Fri, Dec 18 2009 11:11 CET 1934 Views
Bulgaria's Interior Ministry: 'ready to compromise' on eavesdropping amendments

Photo: DreCube

The Interior Ministry was ready to accept what were called "far-reaching compromises" on its proposed amendments to the Electronic Communications Act, Bulgarian daily Dnevnik said on December 18 2009.

At a hearing of the parliamentary judiciary committee, Deputy Interior Minister Veselin Vuchkov said the ministry was willing to accept much of the criticism the proposed amendments have drawn and the change the proposal accordingly, but only after first reading in Parliament.

The main stumbling block has been the provision for direct access to communication databases, which Vuchkov said the ministry was not willing to drop.

He said that instead, he would seek to increase mechanisms of control and safeguards to prevent abuse of the database access.

The ministry would be willing to drop the lowering of the bar for crimes for which electronic communication data could be used to two years, Dnevnik said. Instead, it would want to add a list of specific crimes, such as kidnapping, to the current requirement of serious crime, or a minimum of five years imprisonment.

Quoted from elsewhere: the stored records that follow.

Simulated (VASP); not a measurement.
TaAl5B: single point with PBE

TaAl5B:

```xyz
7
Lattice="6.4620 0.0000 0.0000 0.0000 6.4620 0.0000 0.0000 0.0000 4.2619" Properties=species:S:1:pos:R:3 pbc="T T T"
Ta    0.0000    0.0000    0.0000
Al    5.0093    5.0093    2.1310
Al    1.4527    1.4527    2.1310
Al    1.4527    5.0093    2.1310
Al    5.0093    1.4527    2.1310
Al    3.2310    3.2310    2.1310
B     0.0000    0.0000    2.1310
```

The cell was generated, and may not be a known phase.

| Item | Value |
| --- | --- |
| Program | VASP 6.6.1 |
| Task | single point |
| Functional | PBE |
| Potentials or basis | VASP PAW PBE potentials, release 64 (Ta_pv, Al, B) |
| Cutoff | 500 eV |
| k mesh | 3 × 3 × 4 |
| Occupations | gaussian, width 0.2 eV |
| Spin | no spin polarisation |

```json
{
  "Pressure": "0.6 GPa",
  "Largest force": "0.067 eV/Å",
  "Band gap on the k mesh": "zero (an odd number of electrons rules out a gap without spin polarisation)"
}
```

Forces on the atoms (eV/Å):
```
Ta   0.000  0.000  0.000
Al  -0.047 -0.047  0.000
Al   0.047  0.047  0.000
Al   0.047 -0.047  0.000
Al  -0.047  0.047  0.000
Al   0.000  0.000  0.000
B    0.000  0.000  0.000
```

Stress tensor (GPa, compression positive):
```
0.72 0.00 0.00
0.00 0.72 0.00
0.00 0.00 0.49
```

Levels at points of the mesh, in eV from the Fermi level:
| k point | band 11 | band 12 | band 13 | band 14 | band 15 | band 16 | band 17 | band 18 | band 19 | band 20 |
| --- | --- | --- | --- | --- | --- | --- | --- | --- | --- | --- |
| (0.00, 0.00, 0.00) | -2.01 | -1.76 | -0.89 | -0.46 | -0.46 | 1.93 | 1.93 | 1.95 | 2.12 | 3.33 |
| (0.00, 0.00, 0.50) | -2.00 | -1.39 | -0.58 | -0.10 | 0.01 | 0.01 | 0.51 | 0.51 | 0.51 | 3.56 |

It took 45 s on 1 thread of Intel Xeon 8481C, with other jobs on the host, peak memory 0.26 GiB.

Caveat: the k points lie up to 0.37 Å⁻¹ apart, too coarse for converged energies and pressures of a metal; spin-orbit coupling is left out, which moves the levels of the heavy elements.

On two other points of criticism; a missing timeframe by which data that had been accessed should be destroyed and a mechanism to provide information about access to communication data to those whose data had been access, the ministry was willing to make necessary changes.

Veselin Metodiev, MP for the Blue Coalition, said he would support the proposed amendments if sufficient guarantees against abuse would be in place. At each use of the access appropriate documents could be signed so liability would be clearly established, Metodiev said.

Alexander Kashumov of the Access to Information Programme welcomed the concessions of Interior Ministry, but said he continued to oppose direct access to data.

Earlier in the week, it became clear the current proposal could count on the support only of Prime Minister Boiko Borissov's ruling party GERB and ultra-nationalists Ataka, after the Blue Coalition, Bulgarian Socialist Party and Yane Yanev's Order, Law and Justice party announced their opposition to the proposals.